From 47c3b093a28f1e7ae520a96f173f96d8fde238ee Mon Sep 17 00:00:00 2001
From: lubin <lubin10@baidu.com>
Date: Tue, 8 Mar 2022 06:23:21 +0000
Subject: [PATCH] do feature extraction

---
 deploy/lite_shitu/Makefile                    |   6 +-
 deploy/lite_shitu/generate_json_config.py     |   2 +
 .../{recognition.h => feature_extractor.h}    |  36 ++-----
 deploy/lite_shitu/include/utils.h             |   2 +-
 deploy/lite_shitu/shitu_config.json           | 101 ++++++++++++++++++
 .../{recognition.cc => feature_extractor.cc}  |  68 ++++--------
 deploy/lite_shitu/src/main.cc                 |  21 ++--
 7 files changed, 146 insertions(+), 90 deletions(-)
 rename deploy/lite_shitu/include/{recognition.h => feature_extractor.h} (72%)

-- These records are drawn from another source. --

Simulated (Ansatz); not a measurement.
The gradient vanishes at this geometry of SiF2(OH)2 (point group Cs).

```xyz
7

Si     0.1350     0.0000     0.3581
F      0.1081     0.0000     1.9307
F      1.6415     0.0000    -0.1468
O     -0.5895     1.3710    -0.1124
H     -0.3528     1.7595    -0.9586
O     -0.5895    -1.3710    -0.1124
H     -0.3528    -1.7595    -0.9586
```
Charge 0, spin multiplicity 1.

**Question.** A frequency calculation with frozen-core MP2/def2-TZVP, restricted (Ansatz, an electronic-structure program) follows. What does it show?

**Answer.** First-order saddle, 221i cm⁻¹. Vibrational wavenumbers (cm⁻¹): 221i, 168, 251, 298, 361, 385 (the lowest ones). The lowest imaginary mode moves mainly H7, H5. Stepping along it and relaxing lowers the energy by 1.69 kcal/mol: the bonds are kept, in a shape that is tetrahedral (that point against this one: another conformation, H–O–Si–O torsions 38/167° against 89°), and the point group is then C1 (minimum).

 create mode 100644 deploy/lite_shitu/shitu_config.json
 rename deploy/lite_shitu/src/{recognition.cc => feature_extractor.cc} (65%)
diff --git a/deploy/lite_shitu/Makefile b/deploy/lite_shitu/Makefile
index 64ee6aed8..53cc7d7aa 100644
--- a/deploy/lite_shitu/Makefile
+++ b/deploy/lite_shitu/Makefile
@@ -9,15 +9,13 @@ endif
 ${info ARM_ABI: ${ARM_ABI}}
 ${info ARM_PLAT: ${ARM_PLAT}; option[arm7/arm8]}
 
-include ../Makefile.def
-
-LITE_ROOT=../../../
+LITE_ROOT=libs/inference_lite_lib.android.armv8
+include ${LITE_ROOT}/demo/cxx/Makefile.def
 ${info LITE_ROOT: $(abspath ${LITE_ROOT})}
 
 THIRD_PARTY_DIR=third_party
 ${info THIRD_PARTY_DIR: $(abspath ${THIRD_PARTY_DIR})}
 
-
 OPENCV_VERSION=opencv4.1.0
 OPENCV_LIBS = ${THIRD_PARTY_DIR}/${OPENCV_VERSION}/${ARM_PLAT}/libs/libopencv_imgcodecs.a \
               ${THIRD_PARTY_DIR}/${OPENCV_VERSION}/${ARM_PLAT}/libs/libopencv_imgproc.a \
diff --git a/deploy/lite_shitu/generate_json_config.py b/deploy/lite_shitu/generate_json_config.py
index 1525cdab9..37d06c47e 100644
--- a/deploy/lite_shitu/generate_json_config.py
+++ b/deploy/lite_shitu/generate_json_config.py
@@ -130,6 +130,8 @@ def main():
             y["type"] = k
             config_json["RecPreProcess"]["transform_ops"].append(y)
 
+    # set IndexProces
+    config_json["IndexProcess"] = config_yaml["IndexProcess"]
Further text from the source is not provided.